St. Augustine School v. Underly, No. 22-2846 (7th Cir. 2023)Annotate this Case
In 2015, the Forro children attended St. Augustine, a self-identified Catholic school in Hartford, Wisconsin. Wisconsin provides transportation benefits for parents who send their children to private sectarian schools, Wis.Stat. 121.54. The school district and the state superintendent of public instruction denied the Forros' request because transportation was being provided to St. Gabriel, another Catholic school in the area. The law stipulates that only one school from a single organizational entity in each “attendance area” may qualify for benefits. While both claim an affiliation with Catholicism, the two schools are not affiliated with one another in other significant ways. St. Augustine and the Forros sued. Several years of litigation ensued, including a trip to the U.S. Supreme Court, two published Seventh Circuit opinions, and a Supreme Court of Wisconsin opinion, after which the Seventh Circuit concluded that the denial of transportation benefits violated Wisconsin law because it rested on an improper methodology for determining affiliation between two schools of similar faith.

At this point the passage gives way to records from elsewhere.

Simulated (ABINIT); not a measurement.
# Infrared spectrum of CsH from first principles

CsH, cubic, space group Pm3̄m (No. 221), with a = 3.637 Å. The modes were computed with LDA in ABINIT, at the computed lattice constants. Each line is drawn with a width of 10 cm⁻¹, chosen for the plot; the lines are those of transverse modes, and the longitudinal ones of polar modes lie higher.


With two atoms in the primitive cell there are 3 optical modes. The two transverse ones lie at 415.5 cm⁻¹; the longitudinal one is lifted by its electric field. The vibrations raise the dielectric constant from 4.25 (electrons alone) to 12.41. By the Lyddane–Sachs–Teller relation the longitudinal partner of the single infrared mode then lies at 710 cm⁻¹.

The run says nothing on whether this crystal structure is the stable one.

After noting that certain state law claims had been waived and that the federal constitutional issues did not require resolution, the Seventh Circuit affirmed that a declaratory judgment remains in effect against the Superintendent and the School District. The district court may decide what attorneys’ fees the plaintiffs should be awarded, if any, given that they have prevailed only in obtaining declaratory relief under state law.